Your original question is false for the round sphere, since for the unit vector $v$ orthogonal to $\gamma'(0)$ you get $|J(t)|^2=\sin^2(t)$, while $\tan(t)>t$ for $t\in (0, \pi/2)$.

It follows immediately from the Taylor expansion for $|J(t)|$ that your inequality holds if curvature of $M$ is negative. The inequality is probably also true for manifolds of nonpositive curvature, but would require a bit more work.

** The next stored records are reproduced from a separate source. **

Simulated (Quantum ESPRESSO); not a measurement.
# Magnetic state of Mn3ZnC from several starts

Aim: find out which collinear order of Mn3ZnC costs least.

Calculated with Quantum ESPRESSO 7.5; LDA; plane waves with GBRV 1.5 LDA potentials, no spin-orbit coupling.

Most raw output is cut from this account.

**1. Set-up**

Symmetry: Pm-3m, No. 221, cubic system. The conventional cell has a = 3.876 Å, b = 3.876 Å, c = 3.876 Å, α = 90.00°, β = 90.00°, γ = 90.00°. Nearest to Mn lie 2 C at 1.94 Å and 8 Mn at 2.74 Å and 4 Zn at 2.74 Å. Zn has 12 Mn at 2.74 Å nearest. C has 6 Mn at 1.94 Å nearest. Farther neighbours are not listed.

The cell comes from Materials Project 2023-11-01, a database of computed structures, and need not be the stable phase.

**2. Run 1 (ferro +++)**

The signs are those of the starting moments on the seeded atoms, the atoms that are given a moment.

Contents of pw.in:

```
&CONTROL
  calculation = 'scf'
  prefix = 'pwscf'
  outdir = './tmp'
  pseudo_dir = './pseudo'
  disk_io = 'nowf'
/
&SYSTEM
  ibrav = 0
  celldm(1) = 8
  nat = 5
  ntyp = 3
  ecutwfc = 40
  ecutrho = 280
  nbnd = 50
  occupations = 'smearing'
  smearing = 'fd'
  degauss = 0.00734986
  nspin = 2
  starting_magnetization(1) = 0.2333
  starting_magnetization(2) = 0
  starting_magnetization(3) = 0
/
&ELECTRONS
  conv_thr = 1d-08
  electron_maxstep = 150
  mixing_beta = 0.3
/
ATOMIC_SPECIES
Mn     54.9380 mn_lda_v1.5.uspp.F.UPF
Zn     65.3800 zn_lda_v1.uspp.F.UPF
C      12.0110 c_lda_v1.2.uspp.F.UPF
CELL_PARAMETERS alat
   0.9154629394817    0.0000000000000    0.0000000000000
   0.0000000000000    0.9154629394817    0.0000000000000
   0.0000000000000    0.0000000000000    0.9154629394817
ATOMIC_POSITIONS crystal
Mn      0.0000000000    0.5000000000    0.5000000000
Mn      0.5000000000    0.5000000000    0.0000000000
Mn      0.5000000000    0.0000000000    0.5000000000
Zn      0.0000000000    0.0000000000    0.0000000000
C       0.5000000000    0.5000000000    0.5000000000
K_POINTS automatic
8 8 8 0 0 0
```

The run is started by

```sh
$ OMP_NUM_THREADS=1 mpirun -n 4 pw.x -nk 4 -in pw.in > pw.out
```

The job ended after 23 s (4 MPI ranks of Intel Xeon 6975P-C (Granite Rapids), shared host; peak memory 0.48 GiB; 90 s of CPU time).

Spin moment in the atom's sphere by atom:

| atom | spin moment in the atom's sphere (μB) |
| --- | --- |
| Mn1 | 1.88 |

Edit: Here is the proof of the inequality in the case of nonpositive sectional curvature. I will assume that $J'(0)$ is a unit vector orthogonal to $\gamma'(0)$ (since the proof in the case of the tangential Jacobi field $t\gamma'(t)$ is clear: you get the equality). Let $v(t)=|J(t)|^2$ and let $\tilde{v}=|\tilde{J}(t)|^2$, where $\tilde{J}$ is a Euclidean Jacobi field (so that $\tilde{J}(0)=0$, and $\tilde{J}'(0)$ is also a unit vector orthogonal to $\tilde{\gamma}'(0)$, where $\tilde{\gamma}$ is a Euclidean geodesic). Then you get the comparison inequality: $$ v' \tilde{v} \ge v \tilde{v}' $$
for all $t$, see do Carmo's book "Riemannian Geometry", proof of Rauch comparison theorem, pages 216-217. You get: $\tilde{v}= t^2, \tilde{v}'=2t$ and the above comparison inequality becomes the inequality $$ \frac{t}{2} v'\ge v $$ for all $t$, which is exactly the inequality that you are asking for (since for small $t$, $d(\gamma(t))=t$).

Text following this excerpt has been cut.